3. What sets your wine blog apart from the pack?
I wrote and rewrote the answer to this question like 6 times, literally. I wrote about how I am a systems thinker and I try to bring that to the blog. About how I care about healthy food and unprocessed wine. About how my blog is better as a marathon and not as a sprint. About the lighter style of red wines that I prefer. And then I realized this: what really sets it apart is the same set of contradictions that define me in real life. I take things very seriously but I make fun of myself and of everything else if I can. I’m respectful but I’m also a real smart-ass. I believe in the establishment but I also think it can go get bent. I cry at the movies and generally am a real softie, but I can scrap with the big boys if I have to. I love the idea of luxurious dining at fine restaurants but I hate shaving and prefer messy clothes. I feel confident about what I know but I love to ask questions and to learn. I’m not into standing on a soapbox but I believe strongly in eating and drinking healthy, and I’ll tell you so every chance that I get. This stuff shows up in my blog somehow – I hope.
4. How would you characterize the growth in your readership since beginning your blog?

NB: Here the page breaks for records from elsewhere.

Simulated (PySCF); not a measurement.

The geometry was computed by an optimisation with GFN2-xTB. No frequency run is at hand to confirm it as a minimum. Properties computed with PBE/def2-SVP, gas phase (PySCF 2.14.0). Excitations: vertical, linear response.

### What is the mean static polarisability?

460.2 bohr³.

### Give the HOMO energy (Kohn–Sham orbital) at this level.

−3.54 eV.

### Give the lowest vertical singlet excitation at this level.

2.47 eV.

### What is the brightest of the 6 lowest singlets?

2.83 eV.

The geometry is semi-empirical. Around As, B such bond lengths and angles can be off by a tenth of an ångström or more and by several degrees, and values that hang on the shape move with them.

Slow growth for a while, but then Eric Asimov included me on his blogroll and things picked up. Then stayed level for a while, until for some reason things picked up again last summer, and after a few notable bloggers mentioned my blog in their Fermentation Bloggerviews, things picked up even more. But you know what – high readership isn’t my goal. I didn’t start blogging with the fantasy of having lots of people watch me. My goal is to learn, and to interact with other people who also care very much about learning about wine. If other people find this interesting and want to follow along and interact with me, I welcome that.
5. Do you accept samples for review?
Yes but only if I get to write or not write whatever I want regarding the wine.
6. What kind of wine rating/review system do you use and why?
I don’t use ratings on my blog. If I did I would be suggesting that I have the breadth of tasting experience to rate a wine among its peers, and I most often do not. And in the very few instances that I actually do have that experience, I prefer to tell whatever story I have with the wine, and let that speak for itself. There are plenty of other places to go for ratings.
7. How do you fit the maintenance of your wine blog into your daily schedule?
I run my own business out of a home office. The boss inside of me is usually pretty cool about allotting a little time each day to the blog.
8. Have you utilized any particular techniques to successfully market your blog?
Nope. I’ve done nothing other than actually writing the thing.
9. In your view how, if at all, is blogging different than traditional wine writing for print?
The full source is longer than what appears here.